Why a Year Dedicated to Faith? Reply

Finding the Right Door

Have you ever experienced the following: you are at someone’s house for the first time and you need to use the restroom. You ask where it is and they tell you, “down the hall to the left.” You go down the hall and you find two doors. You open the first one and you say to yourself, “Oh, oh, wrong door!” Lesson? To get to the right room you have to open the right door.

Pope Benedict in his Apostolic Letter proclaiming a “Year of Faith” uses the image of faith as a “door.” It is the door to true happiness. Not all doors allow you to enter true happiness, which is the possession of God forever in Heaven. Self-centered spirituality will not do. Pious practices geared only to emotional living of Christian life will not do. Mere effort to understand and develop our human potentiality will not do. All of these are the wrong doors.
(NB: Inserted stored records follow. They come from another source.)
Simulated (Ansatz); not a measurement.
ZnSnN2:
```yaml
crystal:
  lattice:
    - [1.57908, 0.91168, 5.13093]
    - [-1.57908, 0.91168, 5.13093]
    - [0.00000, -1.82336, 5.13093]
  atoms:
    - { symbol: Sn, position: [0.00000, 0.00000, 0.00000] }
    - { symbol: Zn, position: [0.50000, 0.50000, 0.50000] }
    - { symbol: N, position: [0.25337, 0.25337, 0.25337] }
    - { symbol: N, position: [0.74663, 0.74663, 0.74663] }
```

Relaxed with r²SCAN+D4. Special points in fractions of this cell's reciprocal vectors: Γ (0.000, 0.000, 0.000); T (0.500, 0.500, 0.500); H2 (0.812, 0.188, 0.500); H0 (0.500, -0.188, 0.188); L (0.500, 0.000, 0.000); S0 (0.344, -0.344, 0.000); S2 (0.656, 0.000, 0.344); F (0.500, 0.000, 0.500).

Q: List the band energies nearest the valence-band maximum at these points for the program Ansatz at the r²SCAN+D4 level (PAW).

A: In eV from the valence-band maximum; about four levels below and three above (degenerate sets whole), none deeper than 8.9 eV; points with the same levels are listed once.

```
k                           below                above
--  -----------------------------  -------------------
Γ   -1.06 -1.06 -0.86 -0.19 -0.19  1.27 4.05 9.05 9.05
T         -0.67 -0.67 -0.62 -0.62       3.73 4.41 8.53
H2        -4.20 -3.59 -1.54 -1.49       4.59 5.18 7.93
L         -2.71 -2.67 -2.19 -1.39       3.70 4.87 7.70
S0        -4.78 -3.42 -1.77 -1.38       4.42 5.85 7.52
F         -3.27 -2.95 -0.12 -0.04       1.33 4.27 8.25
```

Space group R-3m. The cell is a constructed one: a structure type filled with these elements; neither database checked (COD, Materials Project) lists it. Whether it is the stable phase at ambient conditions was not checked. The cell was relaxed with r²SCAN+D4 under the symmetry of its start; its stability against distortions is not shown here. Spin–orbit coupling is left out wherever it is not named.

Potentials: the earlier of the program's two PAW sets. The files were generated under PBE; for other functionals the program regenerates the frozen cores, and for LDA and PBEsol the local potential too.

Why a Year dedicated to Faith?

What first stands out is the date chosen for the opening of this Year, October 11, 2012. It is related to two anniversaries and an event. This date coincides with the 50th Anniversary of the opening of the Second Vatican Council and with the 20th Anniversary of the publication of the Catechism of the Catholic Church. The event is the Synod of Bishops on “The New Evangelization for the Transmission of the Christian Faith” which will begin in October.

Pope Benedict in his letter refers four times to the Year of Faith as a “good opportunity”. He considers the above-mentioned Synod as “a good opportunity to usher the whole Church into a time of particular reflection and rediscovery of the faith.”

Second Vatican Council

The Pope deliberately timed the launch of the Year of Faith to coincide with the 50th anniversary  of the opening of the Second Vatican Council because it seemed it would provide “a good opportunity to help understand that the texts bequeathed by the Council Fathers have lost none of their value or brilliance.” Since this Year is meant to arouse in every believer the aspiration to profess the faith in fullness, he sees it as “a good opportunity to intensify the celebration of the faith in the liturgy, especially in the Eucharist.” And finally, since “faith without charity bears no fruit” the Year of Faith will also be “a good opportunity to intensify the witness of charity.”

If we want to be in tune with the Holy Father’s invitation we have to ask ourselves, “How well do I know and live my faith?” “Have I ever read or sought to understand the essential content of the Second Vatican Council documents?” “Do I prepare myself to participate deeply and actively in the Celebration of the Eucharist?” “Am I a true witness of charity?”

Other objectives or tasks of the Year of Faith are:

  • “To rediscover the content of the faith that is professed, celebrated, lived and prayed, and to reflect on the act of faith.”
  • “A concerted effort to rediscover and study the fundamental content of the faith that receives its systematic and organic synthesis in the Catechism of the Catholic Church.”
  • “Retracing the history of our faith, marked as it is by the unfathomable mystery of the interweaving of holiness and sin.”

As can be seen by the words in bold type in this article, the Holy Father repeats a word that is a program in itself, “rediscover”. To rediscover implies two things mainly: the object of our rediscovery already existed and was known before but later forgotten; it implies an effort on our part. This rediscovery is geared towards the renewal of the Church which is called to a renewed conversion and a life of witness in order to carry out the task of Evangelization, proclaiming the Gospel. That is why the Pope calls for a New Evangelization: “There is a need for a stronger ecclesial commitment to new evangelization in order to rediscover the joy of believing and the enthusiasm for communicating the faith.”

We will communicate the faith in the measure in which we know it and let it transform our life. What good is it to believe if our lives are not transformed by what we believe? How can we give witness to the redeeming action of Christ, how can we feel that “the love of Christ impels us” (2 Cor 5:14) to evangelize  if we don’t encounter Christ by “faith working through love” (Gal 5:6)?

“The ‘door of faith’ (Acts 14:27) is always open for us, ushering us into the life of communion with God and offering entry into his Church. It is possible to cross that threshold when the word of God is proclaimed and the heart allows itself to be shaped by transforming grace.”

We have a great opportunity before us to not only find the right door that leads to salvation, but also help many people in search of God to find the right path towards the “door of faith.”